Today’s employees are also expected to deliver a much higher output than before as they work harder to get their own work and that of their former colleagues done.

What is needed is a new social conscience paradigm – a strategy that leads to employment opportunities, fair treatment of existing employees and a profit for employers.  

The South African economy’s inability to create sufficient jobs for purposes of unemployment reduction was again illustrated by the second quarter results of the Quarterly Employment Survey (QES).

According to QES released by Statistics South Africa, formal sector employment excluding the agricultural sector, declined by 28 000 workers compared to the first quarter of 2013. Compared to the second quarter of 2012 the number of employees working in the formal sector (excluding in the agricultural sector) increased by only 7000.

When analysed in conjunction with economic growth statistics, it becomes clear that more value is added in the production process per worker. In the first quarter the value added per formal sector job (excluding in the agricultural sector) was R3.368 million. This increased to R3.461 million in the second quarter of 2013. The value added per formal sector job was also almost 7% higher when compared to the second quarter of 2012.

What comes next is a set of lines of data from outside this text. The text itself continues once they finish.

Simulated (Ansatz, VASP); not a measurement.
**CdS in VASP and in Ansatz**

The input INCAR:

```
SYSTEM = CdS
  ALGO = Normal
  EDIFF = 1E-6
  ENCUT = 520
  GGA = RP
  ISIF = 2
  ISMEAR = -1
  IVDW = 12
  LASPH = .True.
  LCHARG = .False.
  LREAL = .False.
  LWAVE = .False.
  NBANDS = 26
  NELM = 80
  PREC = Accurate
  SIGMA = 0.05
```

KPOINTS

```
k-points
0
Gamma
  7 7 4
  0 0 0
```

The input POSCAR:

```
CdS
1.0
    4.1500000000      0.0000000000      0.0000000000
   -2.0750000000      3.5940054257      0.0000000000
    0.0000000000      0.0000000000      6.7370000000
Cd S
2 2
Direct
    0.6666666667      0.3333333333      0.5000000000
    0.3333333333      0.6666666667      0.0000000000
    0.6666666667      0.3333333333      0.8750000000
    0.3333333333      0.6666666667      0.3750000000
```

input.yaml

The above numbers can also be interpreted in another way, namely the output created per person. In this context it is clear that the output per person is increasing, suggesting that less formal sector workers are needed to create the same output.

Whilst the above suggests higher productivity, it is also a worrying phenomenon, especially when viewed in the context of job losses in a country such as South Africa with almost 8 million people unemployed (according to the expanded definition of unemployment) in the second quarter of 2013.

For instance, in the beleaguered mining sector some 23 000 formal mining jobs had been lost over the year since the second quarter of 2012, whilst gross worker earnings increased by almost R1 billion. This means that the average gross worker earnings increased 8.9% over the year between the second quarter of 2012 and second quarter of 2013. Put differently, had no jobs been lost and the number of employed workers remained constant throughout, the average increase in gross earnings would only have been 4.1%. So 23 000 workers had to be sacrificed for an additional increase of 4.8 percentage points.

The same phenomenon – sacrificing workers for higher wages occurred in the manufacturing industry.

Notwithstanding the above, listed mining and manufacturing companies continue to post healthy profits an annual basis. This changes the above inferences as it means that workers are sacrificed in order to assure shareholders of higher profits.

In short, in order to make the rich richer, the number of poor people must increase. This is not sustainable and a different way of thinking is needed by especially corporate management and shareholders.   

Increased employment opportunities might mean lower profits in the short term, but increased economic activity by workers who have money to spend will lead to super profits in the long run.